Ceramics by Raoul Dufy
Raoul Dufy began working as an accountant with a coffee importer at the age of 14. At night however he attended courses at the Ecole de Beaux-Arts in Le Havre. As of 1895 he painted academic watercolour paintings of landscapes as well as portraits and self-portraits. In 1900 he was granted a scholarship which allowed him to move to Paris and study at the Ecole des Beaux-Arts. He studied along with George Braque. In 1901 he was able to hold an exhibition for the first time.
As of 1904 his work became influenced by impressionists and post-impressionists. When in 1905 at the Salon des Indépendants he became acquainted with the fauvists, more particularly with the work of Matisse, he gradually let go of his academic style of painting. The fauvist influence disappeared as early as 1909 however, after having come into contact with the work of Cézanne. He increasingly began developing his own style which, after a flirt with cubism, took concrete shape. Dufy is primarily known for his colourful paintings which illustrate joie de vivre, but this is only one aspect of his work. He illustrated no less than 50 books. Dufy was an illustrator of the literary work of Apollinaire, Mallarmé, Gide and Colette among others.
When he met Paul Poiret in 1911, one of the greatest 20th-century fashion designers, he realized his first textile designs. The following year he was offered a contract with the Bianchini-Férier house in Lyon where he would work as a motif designer for printed or woven silk for 17 years. He created no less than 5,000 watercolour paintings and gouaches for fabric designs. In 1918 he realized his first theatre set design. His designs for the set and the costumes of “Le boeuf sur le toit” by Cocteau were met with much praise.

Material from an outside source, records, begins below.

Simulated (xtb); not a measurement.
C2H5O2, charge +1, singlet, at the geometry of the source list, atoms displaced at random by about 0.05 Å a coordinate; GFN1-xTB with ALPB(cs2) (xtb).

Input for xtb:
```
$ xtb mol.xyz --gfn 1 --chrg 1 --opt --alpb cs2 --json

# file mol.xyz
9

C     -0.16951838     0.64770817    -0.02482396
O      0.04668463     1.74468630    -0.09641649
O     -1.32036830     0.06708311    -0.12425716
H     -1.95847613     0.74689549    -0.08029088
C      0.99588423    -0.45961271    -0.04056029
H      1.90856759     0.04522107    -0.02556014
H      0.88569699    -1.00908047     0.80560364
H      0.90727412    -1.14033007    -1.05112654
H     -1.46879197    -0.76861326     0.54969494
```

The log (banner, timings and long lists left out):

In 1923 he experimented for the first time with ceramic art. He designed a great many sets for the vases of Catalan ceramic artist José Lloréns Artigas. Dufy had his first exposition in Brussels in the gallery Le Centaure. Dufy’s contribution to the applied arts was significant. He completely abstained from making a hierarchical distinction between the “higher” (or visual) arts and the “lower” (the applied arts). He practised both with equal enthusiasm. In 1937 Raoul Dufy designed a 10-metre high and 60-metre wide mural for the Electricity palace at the Paris World Fair, an homage to electricity. During his journey to the United States in 1950-1951 he created countless textile, set and carpet designs. Dufy died in 1953 in Forcalquier in southern France.
Naturally, the Design Museum Gent exhibition focuses on his work as a decorative painter, and will display a ceramics collection which has never before been seen in Belgium. The objects are brought in from various French private collections and from museums.